Ground conditions are ‘relatively dry’ in areas between Yellowknife and the territory’s southwest as the NWT wildfire season begins.
That’s according to Richard Olsen, fire operations manager with the territorial government’s Department of Environment and Natural Resources.
The department held its first weekly briefing for the 2016 wildfire season Thursday. Fire season officially started on May 1.
Olsen says several parts of the territory experienced above-average temperatures over the winter, and those conditions are expected to carry into the spring.
“We’re still looking at ground conditions that are relatively dry from the area of Yellowknife down to Fort Liard,” he said.
“Throughout western Canada, we’ve been looking at conditions that have indicated very little snow in a lot of the areas and warmer conditions.
“We’re still looking for a continuation of normal to above-normal temperatures through May into June.”
That being said, Olsen also anticipates more precipitation than usual ahead of the summer.
Firefighters stationed in Fort Smith and Fort Providence are scheduled to begin “refresher” training next week, with training in more northern communities to follow.
Olsen says he expects most fire crews to be staffed in the weeks to come.
“We’re aware and being wary of what the conditions are and we’re just making sure we have things prepared and in place and able to respond when the conditions dictate.
“We expect that our full amount of fire crews will be staffed by just after the long weekend in May.”
In total, the NWT will have 144 firefighters at its disposal this summer, with an additional 140 support staff (technicians, air attack officers, support workers) on hand as well.
Officials are bracing themselves for another busy wildfire season following two of the most intense summers on record.
2014 was the Northwest Territories’ worst forest fire season on record, when 385 fires burnt roughly 3.5 million hectares of land.
Despite a fast start to 2015, a total of 245 wildfires were recorded on the season, burning 646,954 hectares.
Olsen says precipitation and temperatures in the weeks to come will dictate how quickly the fire season starts in the NWT.

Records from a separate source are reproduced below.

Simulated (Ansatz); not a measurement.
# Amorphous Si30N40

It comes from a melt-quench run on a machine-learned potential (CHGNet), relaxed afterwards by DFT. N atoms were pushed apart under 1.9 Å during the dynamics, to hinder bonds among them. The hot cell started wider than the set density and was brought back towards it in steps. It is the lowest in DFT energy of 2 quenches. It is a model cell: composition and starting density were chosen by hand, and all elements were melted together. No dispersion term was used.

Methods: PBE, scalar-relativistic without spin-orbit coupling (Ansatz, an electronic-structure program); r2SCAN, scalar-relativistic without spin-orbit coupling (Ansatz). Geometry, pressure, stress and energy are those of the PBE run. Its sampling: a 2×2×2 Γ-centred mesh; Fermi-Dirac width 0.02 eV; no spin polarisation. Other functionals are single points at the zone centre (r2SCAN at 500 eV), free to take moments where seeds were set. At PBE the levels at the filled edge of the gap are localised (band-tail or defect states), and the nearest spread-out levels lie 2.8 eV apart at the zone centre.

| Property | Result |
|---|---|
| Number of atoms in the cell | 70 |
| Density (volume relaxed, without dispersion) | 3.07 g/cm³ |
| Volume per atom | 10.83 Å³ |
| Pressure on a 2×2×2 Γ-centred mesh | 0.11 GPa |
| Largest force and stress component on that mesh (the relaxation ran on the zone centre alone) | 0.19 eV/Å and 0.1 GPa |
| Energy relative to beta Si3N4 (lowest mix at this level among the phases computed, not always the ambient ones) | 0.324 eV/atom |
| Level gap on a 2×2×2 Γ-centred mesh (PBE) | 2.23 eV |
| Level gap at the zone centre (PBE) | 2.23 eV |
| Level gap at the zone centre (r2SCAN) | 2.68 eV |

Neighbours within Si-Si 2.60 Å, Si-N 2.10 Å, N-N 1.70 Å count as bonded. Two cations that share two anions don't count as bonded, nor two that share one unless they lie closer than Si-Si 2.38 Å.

He also says it’s important to be mindful of where we live, and that forest fires are a natural phenomenon in this part of the country.
“We should always be aware that we live in the boreal forest and the boreal forest, ecologically, is rejuvenated through burning.
“We should be looking at … the ways individually, as a community and as a whole population how we can work together to help mitigate the risk and plan and prepare for these kinds of events.”